1 tbsp matcha powder

2 cups almond flour

1 1/2 cup powdered sugar (approximately)

1/2 cup granulated sugar

3 egg whites

1/4 tsp vanilla extract

Lavender Buttercream

1 1/2 tbsps culinary lavender

2 tbsps granulated sugar

2 and 2/3 to 3 and 2/3 cups powdered sugar

2 sticks unsalted butter

2 to 3 tbsps heavy whipping cream

1/4 tsp vanilla extract


Instructions

Matcha Macarons

1. Whisk together the almond flour, powdered sugar, cream of tartar and matcha powder in a large bowl.

2. Beat the egg whites and granulated sugar together in a stand mixer until stiff peaks form.  Add in the vanilla extract if using since it’s liquid.

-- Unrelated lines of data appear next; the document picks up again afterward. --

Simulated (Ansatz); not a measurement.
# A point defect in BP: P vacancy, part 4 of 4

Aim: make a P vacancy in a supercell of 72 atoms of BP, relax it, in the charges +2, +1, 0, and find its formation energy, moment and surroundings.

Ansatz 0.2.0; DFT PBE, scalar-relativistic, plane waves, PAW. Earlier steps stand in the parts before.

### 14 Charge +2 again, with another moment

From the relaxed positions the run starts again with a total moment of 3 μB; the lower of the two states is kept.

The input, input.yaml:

3. Pout the liquid ingredients into the bowl with the dry ingredients, and whisk again to combine.

4. Prepare your piping bags and piping tips, spoon the batter into the bag and secure.

5. Get out two baking sheets and line with parchment paper.

6. Pipe the macarons out in small circles.

7. Preheat the over to about 300 degrees and bake the macarons for 15 minutes.

Lavender Buttercream

1. Process the culinary lavender and granulated sugar in a small food processor or coffee grinder.

2. Pour this mixture into a stand mixer, then add the unsalted butter, heavy whipping cream, vanilla extract, and powdered sugar.  (You can also add purple food coloring if you like).

3. Beat the mixture together in the stand mixer for approximately six minutes, or until thoroughly combined.

Putting it all together

1. When the cookies are done, take them out of the oven and let them cool about 15 minutes.

2. Fill a piping bag with the lavender buttercream, and pipe a bit onto half of the cookies, piecing it together with another cookie on top, and serve or store in the fridge.